Not the least of the ironies of this situation is it appears all to have been a typical Jakarta shadow play anyway. It is unclear that any Indonesian military assets have been moved at all, though this did not stop the aforementioned Financial Review article seriously claiming, with utter fatuousness, there was a chance of someone in Indonesia's or Australia's militaries firing "a pot shot" at each other.

It is the case that Indonesian politics is complex, fissiparous, culture-specific, high-context and difficult for outsiders to follow. It is also the case that in the repertoire of the international people-smuggling industry blackening the reputation of Western law enforcement and military agencies, and hopefully therefore provoking litigation and paralysing inquiries, is a standard piece. The Australian political class needs a great deal more sophistication and, frankly, a great deal more basic knowledge, to cope effectively with these challenging realities.

SOURCE





Forgotten: Historic hot temperatures recorded with detail and care in Adelaide

What I found most interesting about this was the skill, dedication and length of meteorological data taken in the 1800′s. When our climate is “the most important moral challenge” why is it there is so little interest in our longest and oldest data?

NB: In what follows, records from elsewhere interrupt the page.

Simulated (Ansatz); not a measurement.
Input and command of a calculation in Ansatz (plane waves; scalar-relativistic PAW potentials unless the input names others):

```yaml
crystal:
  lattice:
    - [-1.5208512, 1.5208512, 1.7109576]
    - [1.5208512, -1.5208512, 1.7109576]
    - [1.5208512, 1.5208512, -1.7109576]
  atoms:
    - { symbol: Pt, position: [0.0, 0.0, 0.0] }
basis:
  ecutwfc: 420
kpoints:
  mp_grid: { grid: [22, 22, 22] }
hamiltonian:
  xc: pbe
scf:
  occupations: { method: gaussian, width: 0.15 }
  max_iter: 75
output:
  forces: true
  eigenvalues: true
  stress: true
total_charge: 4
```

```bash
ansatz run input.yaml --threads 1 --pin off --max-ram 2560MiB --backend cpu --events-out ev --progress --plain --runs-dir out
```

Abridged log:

Who knew that one of the most meticulous and detailed temperature records in the world from the 1800′s comes from Adelaide, largely thanks to Sir Charles Todd. The West Terrace site in Adelaide was one of the best in the world at the time, and provides accurate historic temperatures from  “Australia’s first permanent weather bureau at Adelaide in 1856″. (Rainfall records even appear to go as far back as 1839.)  Lance Pidgeon went delving into the National Archives and was surprised at what he found.

If we want to understand our climate the records from the 1800′s in Adelaide are surely worth attention?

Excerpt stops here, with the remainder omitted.